The telephone rang last Sunday and it was my cousin calling. He asked if I was going to be home later that afternoon. I said sure, c’mon over…always got time to visit with family. He went on, however, to explain why this was no ordinary visit…indeed, this time his visit was prompted by something he was required by law to do. As the administrator for his brother’s estate…today his visit was also in the official capacity of transferring some property that found my name next to it in the deceased’s will.
Hmmm…that was sort of a surprise. Now I know my deceased cousin was fairly well-to-do and had lots of personal property, but I never expected that he would remember me in his will. In fact, he comes from a fairly large family so I fully expected that his entire estate would be split among brothers, sisters, nephews and nieces…not some cousin who is actual a first cousin once removed (gosh I hate that genealogy stuff).
Anyhow, I must admit the suspense of waiting to see what I was getting certainly kept me intrigued. Part of me really didn’t want to accept anything, yet I struggled with the thought that receiving something from an estate is really a gift to the living and it would be downright rude not to accept it.
Okay, I have to admit…I did have a hunch the item I’d be receiving would be either a gun or some other item outdoors-related. My cousin was big into collecting guns and cherished them like few other people I have ever known. As it turned out, I wasn’t disappointed…when my cousin arrived he handed me a small suitcase and stated that his brother wanted me to have this.
As I reached for the suitcase I had to fight back the tears. Hey, I’ll be the first to admit…even though his death occurred over 18 months ago his memory is still quite vivid and he continues to live on in my heart. I knew that whatever would be in that suitcase would only be a small piece of tangible property, but it would further embody his soul and be a constant reminder for me not to forget the man he once was.
Immediately upon opening the case I knew what it was. I had inherited a matching pair of Colt New Frontier .22LR revolvers. Now mind you…these were not just any pistols. Nope, my cousin was fanatical about plinking and these two pistols were his favorites for that particular activity. So much so that he even had a custom made holster set made for the guns with .22 shell loops and all the fancy leather detailing. I inherited the whole works…wow! I truly was excited.

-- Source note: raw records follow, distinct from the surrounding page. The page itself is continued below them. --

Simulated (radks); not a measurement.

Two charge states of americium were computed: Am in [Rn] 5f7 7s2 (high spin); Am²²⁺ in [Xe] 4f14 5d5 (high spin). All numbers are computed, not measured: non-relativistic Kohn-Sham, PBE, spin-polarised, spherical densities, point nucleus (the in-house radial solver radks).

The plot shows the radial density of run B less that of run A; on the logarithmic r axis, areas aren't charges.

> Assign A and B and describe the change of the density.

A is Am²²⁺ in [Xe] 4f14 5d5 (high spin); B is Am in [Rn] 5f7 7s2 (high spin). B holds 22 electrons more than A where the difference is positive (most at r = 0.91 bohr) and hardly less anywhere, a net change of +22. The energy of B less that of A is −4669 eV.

After my cousin completed his legal obligation of transferring property and departed my house I held the guns and couldn’t help but feel weird about the entire experience. Truth is, I have never inherited property before…except, I suppose, you could say I did when my dad died. But somehow this was much different. When you inherit something from within your own immediate family you already feel as though you own it by the way you use it. Yet, in this case getting the guns was much different. Oh sure, I had shot them before on the range with my now deceased cousin…but never did I feel as though they were mine. And now, of course, they were mine to have and to hold much like he once did.
I couldn’t help but wonder about the thought process that must go into distributing one’s own property. Oddly enough, my wife and I are currently engaged in the process of updating our will…so receiving estate property along with making decisions on who should get your own property at the time of your death makes one feel quite mortal, I must say. Nobody likes to think about dying…yet we all know that throughout the history of civilization nobody has ever cheated death forever. Eventually it catches up to all of us.
To me receiving a gift of the two pistols was certainly much more than distributing property from a person who no longer is living. In fact, I could tell that my cousin put lots of thought into who should receive those pistols. Seemingly nothing he ever did in his life was poorly planned out, and I truly believe that to be the case with who got what particular property in his will, too. I didn’t just inherit two nicely collectible pieces of American firearms history…there was also an unspoken and unwritten message attached to those guns that said I should take them and be sure to use them often. I know my cousin…he would consider it almost sinful to let the guns rot away inside some gun safe never to see the light of day. That’s not how he operated, nor would it be the expectation he would have of their new owner.
I suspect that each and every time I bring these guns out to the range to do some plinking I will think fond thoughts of their previous owner. After all, isn’t that the ideal goal for anyone who bestows property on another individual through inheritance? Being remembered.
Yet, I feel the pressure…the pressure to perform, that is. I’ve seen how these guns are capable of shooting in the hands of someone who once cared deeply about his entire firearms collection. It’s sort of a lofty expectation for me to live up to that same level of expertise and proficiency these guns are accustomed to experiencing by their previous owner.
Even so…these guns have a new owner now…someone who will long cherish not only the two guns I received, but also the person who thought enough of me to entrust them in my life-long care. Tonight I placed them both inside my gun safe next to the ol’ Winchester shotgun that was once my dad’s only gun. Suddenly I now have three guns occupying space in that storage container each in their own way exuding character way beyond their tangible being. The other guns I own, that I purchased, won’t achieve that level of respect and appreciation until someday when I pass them on to some other lucky person or persons…then they, too, will hopefully begin to take on a character of their own with a new owner.